8. If the Escrow Agent reasonably requires other or further
instruments in connection with these Joint Escrow Instructions or obligations in
respect hereto, the necessary parties hereto shall join in furnishing such
instruments.
9. It is understood and agreed that should any dispute arise with
respect to the delivery and/or ownership or right of possession of the documents
or Escrow Funds held by the Escrow Agent hereunder, the Escrow Agent is
authorized and directed in the Escrow Agent's sole discretion (1) to retain in
the Escrow Agent's possession without liability to anyone all or any part of
said documents or Escrow Funds until such disputes shall have been settled
either by mutual written agreement of the parties concerned or by a final order,
decree or judgment of a court of competent jurisdiction after the time for
appeal has expired and no appeal has been perfected, but the Escrow Agent shall
be under not duty whatsoever to institute or defend any such proceedings or (2)

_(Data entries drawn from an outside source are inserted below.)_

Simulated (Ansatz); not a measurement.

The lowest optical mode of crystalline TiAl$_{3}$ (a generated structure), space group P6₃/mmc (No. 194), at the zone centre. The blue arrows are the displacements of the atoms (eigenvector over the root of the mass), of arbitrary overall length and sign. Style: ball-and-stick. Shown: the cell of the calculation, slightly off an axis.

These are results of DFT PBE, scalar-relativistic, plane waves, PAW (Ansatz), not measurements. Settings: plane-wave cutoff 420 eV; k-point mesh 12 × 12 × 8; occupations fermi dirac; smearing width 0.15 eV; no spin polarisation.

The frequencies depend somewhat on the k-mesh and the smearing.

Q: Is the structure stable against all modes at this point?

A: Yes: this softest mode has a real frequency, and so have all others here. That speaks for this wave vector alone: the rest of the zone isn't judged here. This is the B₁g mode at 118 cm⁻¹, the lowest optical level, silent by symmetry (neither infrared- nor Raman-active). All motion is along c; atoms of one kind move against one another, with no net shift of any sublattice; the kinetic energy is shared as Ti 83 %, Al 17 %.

to deliver the Escrow Funds and any other property and documents held by the
Escrow Agent hereunder to a state or federal court having competent subject
matter jurisdiction and located in the State and City of New York in accordance
with the applicable procedure therefor.
10. The Company and the Purchaser agree jointly and severally to
indemnify and hold harmless the Escrow Agent from any and all claims,
liabilities, costs or expenses in any way arising from or relating to the duties
or performance of the Escrow Agent hereunder other than any such claim,
liability, cost or expense to the extent the same shall have been determined by
final, unappealable judgment of a court of competent jurisdiction to have
resulted from fraud, gross negligence or willful misconduct of the Escrow Agent.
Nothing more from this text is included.